The "clean" in "clean coal" refers to a reduction of its environmental impact when burned to generate electricity. Three main technologies - pre-combustion (gasification), post- combustion and oxygen-fuel combustion - have come to the fore, designed to isolate pollutants so they can be sequestered underground or otherwise stored and not sent up the stack.

For now, coal remains a big deal in electricity generation.

According to the Calgary-based Coal Association of Canada (CAC), coal generates roughly 39 percent of the world's electricity and 17 percent of that used in Canada.

With mines in British Columbia, Saskatchewan and Alberta, and to a lesser extent in the Maritimes, Canada ranks 10th globally in total reserves, with four billion tonnes of bituminous coal, the kind burned to generate power.

The CAC and other advocates say Canadian coal offers more stored energy than do all of our oil, natural gas and oilsands supplies combined.

"To satisfy Canada's energy demands going forward, you need to keep all sources of energy on the table," says Bob Stobbs, executive director with the Canadian Clean Power Coalition, an industry group whose members predominantly include coal-burning utilities from Alberta, Saskatchewan, Nova Scotia and North Dakota.

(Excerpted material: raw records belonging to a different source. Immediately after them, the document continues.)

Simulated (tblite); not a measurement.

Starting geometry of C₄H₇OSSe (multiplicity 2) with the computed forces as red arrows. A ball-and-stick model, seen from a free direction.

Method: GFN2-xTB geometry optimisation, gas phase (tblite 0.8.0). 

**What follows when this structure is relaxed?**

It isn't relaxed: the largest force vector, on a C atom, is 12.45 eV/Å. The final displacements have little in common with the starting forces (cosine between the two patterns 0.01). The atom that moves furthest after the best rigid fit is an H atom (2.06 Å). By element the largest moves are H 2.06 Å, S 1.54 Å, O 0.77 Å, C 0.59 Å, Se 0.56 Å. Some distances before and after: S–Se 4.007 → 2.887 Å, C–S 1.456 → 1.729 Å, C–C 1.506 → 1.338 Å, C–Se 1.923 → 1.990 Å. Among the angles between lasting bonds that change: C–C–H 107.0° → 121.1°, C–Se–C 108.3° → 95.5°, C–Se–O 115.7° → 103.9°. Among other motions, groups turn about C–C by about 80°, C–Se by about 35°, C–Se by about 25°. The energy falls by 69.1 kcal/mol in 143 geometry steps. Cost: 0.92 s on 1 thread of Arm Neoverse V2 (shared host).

"We're going to need everything we can get our hands on."

Stobbs notes natural gas has experienced wild price fluctuations and other energy options also bear a high price tag.

However, coal's carbon-rich quality is also its Achilles heel. With an age-old reputation as sooty and polluting, coal is under fire from scientists who say its burning accounts for a significant percentage of global greenhouse gas emissions.

George Nutter, a spokesman for the Ontario Ministry of Energy and Infrastructure, says the decision to move away from coal is based on environmental and economic reasoning.

"The government is interested in reducing carbon-dioxide emissions, and there's no technology in place commercially at this point in time that addresses this," he says.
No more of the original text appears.